Using the same neutral reduces duplicative effort. Selecting and educating two separate ADR professionals requires additional time and expense. Although mediation does not involve formal presentation of evidence, the sole neutral gains substantial knowledge about the dispute during mediation. This familiarity is likely to improve efficiency during arbitration. The rapport, trust, and confidence in the neutral developed during mediation may enhance party comfort in the arbitration phase.

Med-Arb is inherently flexible. Parties may specify a timeframe for mediation, limit the type and amount of discovery, or streamline arbitration procedures. They may agree to limit the number of witnesses, submit joint exhibits, or proceed on documents only. Because the mediator-arbitrator already understands the case, presentation time may be reduced.

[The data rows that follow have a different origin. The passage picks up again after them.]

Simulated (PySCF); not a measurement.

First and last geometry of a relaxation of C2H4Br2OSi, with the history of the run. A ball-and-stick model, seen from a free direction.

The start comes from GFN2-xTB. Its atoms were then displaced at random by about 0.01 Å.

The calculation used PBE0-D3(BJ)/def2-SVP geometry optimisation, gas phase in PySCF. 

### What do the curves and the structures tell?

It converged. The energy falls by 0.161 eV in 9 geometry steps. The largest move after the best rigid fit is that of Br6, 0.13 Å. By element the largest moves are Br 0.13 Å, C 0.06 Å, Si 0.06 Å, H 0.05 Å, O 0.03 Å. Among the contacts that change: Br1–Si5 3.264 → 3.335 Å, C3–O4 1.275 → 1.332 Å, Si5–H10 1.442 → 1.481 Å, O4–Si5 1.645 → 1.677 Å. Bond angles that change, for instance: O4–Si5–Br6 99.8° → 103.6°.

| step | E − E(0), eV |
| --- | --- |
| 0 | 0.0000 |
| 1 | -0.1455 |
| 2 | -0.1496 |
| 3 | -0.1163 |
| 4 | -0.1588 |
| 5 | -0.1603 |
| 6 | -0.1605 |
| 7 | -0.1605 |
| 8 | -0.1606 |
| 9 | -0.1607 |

Parties may also choose the form of arbitration award: standard, reasoned, or detailed with findings of fact and conclusions of law. A standard award is typically the most cost-effective. Settlement terms may be incorporated into a consent award, strengthening enforceability beyond that of a mediated agreement alone.

Risks of Med-Arb


Despite its advantages, Med-Arb poses certain risks. Critics identify concerns regarding confidentiality, impartiality, due process, diminished candor, and potential undue influence.ii
Confidentiality is foundational to mediation. Mediation communications—oral, written, or nonverbal—are generally inadmissible in subsequent proceedings, subject to limited exceptions, such as threats of harm or party agreement to disclosure.iii However, in Med-Arb, the same neutral hears confidential communications during mediation then later serves as arbitrator, therefore, non-disclosure of mediation communications to the ultimate decision-maker is not possible.

The Michigan Court Rule 2.412 (D)(1) and AAA Commercial Rule M-10 acknowledge that the parties may agree to waive the confidentiality privilege. Therefore, the Med-Arb agreement can expressly retain or waive mediation confidentiality.

Rule 408 of the Federal and Michigan Rules of Evidence similarly exclude offers of settlement from evidence in subsequent proceedings. The rationale is to encourage candid settlement discussions. In Med-Arb, however, exclusion is complicated because the neutral has firsthand knowledge of settlement offers.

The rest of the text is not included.